What happens when a single moment changes everything? For seventeen-year-old Cheney, life on earth exists only in history books. The life he and over one thousand other people know is aboard the Plexus spacecraft: self-contained, systematic, and serene. But that was before the radiation wave.
Now Plexus has suddenly turned on them, becoming a terrifying and unrecognizable force. As the crew dwindles under attack, Cheney and his friends need to fight back before the ship that's nurtured them for so long becomes responsible for their destruction.
Imagine, if you will; you have lived your life in complete confinement, in a spacecraft with no windows and no "real" air. You have never seen a cloud or touched an animal. You have never felt the cold of winter or the humidity of summer. You rely on this ship. Without it, there is no life to speak of. And one day, this ship turns on you. And there is nothing else but endless space.
Oh shit, right?
Yeah, so thats whats going down with Cheney. His perfect tranquility and seemingly unfallible home is shattered by a stupid-ass radiation cloud. And the ship...it goes off. Not like a little electrical issues, I mean shit gets up and shoots people IN THE FACE. I mean, imagine a tree walking around, capping a bitch. That's what its like for Cheney and his friends. He has to hide from the walls around him, plus protect all the younger kids, PLUS try to save his family, PLUS he has this crush on this chick...its a whole mess of problems. And, lemme tell you, I loved it.
The thought of Plexus itself, the aforementioned self-contained spacecraft that turns on its inhabitants, is not nearly as interesting as the thought that mankind would be forced to create such a machine to begin with. Further mystery introduces itself when its revealed that they had once had contact with Earth, a connection lost years before. In fact, the entire novel is coated in mystery. But then again, what decent sci-fi isn't?
There's kind of an information dump taking up most of the first half and a good quarter of the second, with Cheney's sensible and rather unattached narrative letting the reader know just how commonplace it is for a boy his age living in space to know about telecommunications. It got pretty bland at times, listening to all this rambling (albeit well researched) techspeak. Though is did a pleasent job creating the world of Plexus, I can't imagine it'd convert any new sci-fi fans into the genre.

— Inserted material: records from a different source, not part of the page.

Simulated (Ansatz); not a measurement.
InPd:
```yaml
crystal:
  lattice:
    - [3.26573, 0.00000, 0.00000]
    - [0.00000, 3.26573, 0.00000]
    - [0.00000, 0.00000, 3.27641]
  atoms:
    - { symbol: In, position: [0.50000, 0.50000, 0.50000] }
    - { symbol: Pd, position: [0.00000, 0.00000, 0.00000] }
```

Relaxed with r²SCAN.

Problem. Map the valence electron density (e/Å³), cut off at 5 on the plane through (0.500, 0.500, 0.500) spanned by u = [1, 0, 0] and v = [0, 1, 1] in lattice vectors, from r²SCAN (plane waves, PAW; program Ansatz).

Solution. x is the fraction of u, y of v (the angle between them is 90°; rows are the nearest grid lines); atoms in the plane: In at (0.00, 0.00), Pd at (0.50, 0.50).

While the plot shines, too many of the characters stutter and die. The scatter-brained yet bordering genius love interest did nothing for me, even as the young crew have to band together to save their asses from the fucking floor. Which is a bad sign, considering anyone can seem like an interesting character in such a situation. The younger kids, including one rebellious little brat who turns out to be the Unlikely Voice of Reason, resonate more with both Cheney and myself, reminding me just a little of those Young Kids v. Monster books that every one of us secretly adores (i.e. It, Lord of the Flies, etc.)
Despite some sloppily done romantic elements and adequete familial bonds, Living Hell does its sci-fi tag justice with intriguing technology at work that science enthusiasts will probably scoff at but anyone with half an imagination will revel in. A decent character read and outstanding modern space epic, Catherine Jinks continues her hold over the Kids Kicking Ass title she so rightly deserves.